Use JRat to profile your program, and compare the results with the timings you made. (Warning: A profiler like JRat makes your program run much more slowly, so either use smaller arrays or be prepared to wait for quite a while.)

## Write up the results

Include a `readme` file (`.txt`, `.doc`, or `.rtf`) with your submission. This file should briefly describe the details of your tests (array sizes, timing strategy, anything else you think is relevant), and conclusions.

For each of the sorting techniques,

• Provide a table of the array sizes you used and the time it took to sort those arrays. You should be able to just copy some of your program output and paste it into your `readme.txt` file.
• Tell what its Big-O running time appears to be. Use numbers from your timings to support your conclusion.

What kind of information does JRat provide? Compare this to the information provided by your timing tests.

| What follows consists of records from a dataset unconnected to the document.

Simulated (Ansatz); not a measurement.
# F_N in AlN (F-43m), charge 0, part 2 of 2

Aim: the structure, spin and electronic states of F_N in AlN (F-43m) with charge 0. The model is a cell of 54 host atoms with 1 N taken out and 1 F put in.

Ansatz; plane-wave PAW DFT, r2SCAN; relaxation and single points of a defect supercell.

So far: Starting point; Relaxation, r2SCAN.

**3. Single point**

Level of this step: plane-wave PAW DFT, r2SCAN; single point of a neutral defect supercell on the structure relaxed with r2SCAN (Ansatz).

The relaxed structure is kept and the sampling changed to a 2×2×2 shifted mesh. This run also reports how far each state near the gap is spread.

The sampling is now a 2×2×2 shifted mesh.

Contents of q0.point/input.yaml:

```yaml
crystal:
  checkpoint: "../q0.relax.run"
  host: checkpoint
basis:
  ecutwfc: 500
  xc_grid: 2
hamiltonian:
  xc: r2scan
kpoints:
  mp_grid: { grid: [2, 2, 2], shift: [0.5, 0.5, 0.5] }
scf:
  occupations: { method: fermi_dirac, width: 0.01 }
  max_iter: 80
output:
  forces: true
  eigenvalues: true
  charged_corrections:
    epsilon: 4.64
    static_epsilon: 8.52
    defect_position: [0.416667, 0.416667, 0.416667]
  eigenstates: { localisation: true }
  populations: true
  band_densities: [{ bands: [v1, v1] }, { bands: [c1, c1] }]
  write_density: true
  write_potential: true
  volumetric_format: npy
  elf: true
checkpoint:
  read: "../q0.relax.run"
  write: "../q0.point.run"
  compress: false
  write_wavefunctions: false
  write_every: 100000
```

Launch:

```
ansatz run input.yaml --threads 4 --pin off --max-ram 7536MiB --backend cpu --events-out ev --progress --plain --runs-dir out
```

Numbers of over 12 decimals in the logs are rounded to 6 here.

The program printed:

The step sort algorithm uses two loops. Write, in English or formal logic notation or both, what the loop invariant is for each of these loops. Which of the standard sorting algorithms (bubble, insertion, selection) is most similar to step sort, and why?

You don't need to write an essay! Anything from half a page to a page should be enough.

# Due date

Your program is due before 6am February 21. Zip up the entire directory for this project, and submit via Blackboard. Only assignments submitted via Blackboard will be accepted--any assignments emailed to me will be discarded without comment. A late penalty of 5 points per day (out of 100 points) will apply.

Because many of you are interviewing this semester, a limited number of 48-hour extensions will be available. To get an extension, email me before 5pm Friday, stating the reason you need the extension. No extensions will be granted after Friday. If you get an extension and fail to get the project in by the extended due date, late points will be counted from the original due date.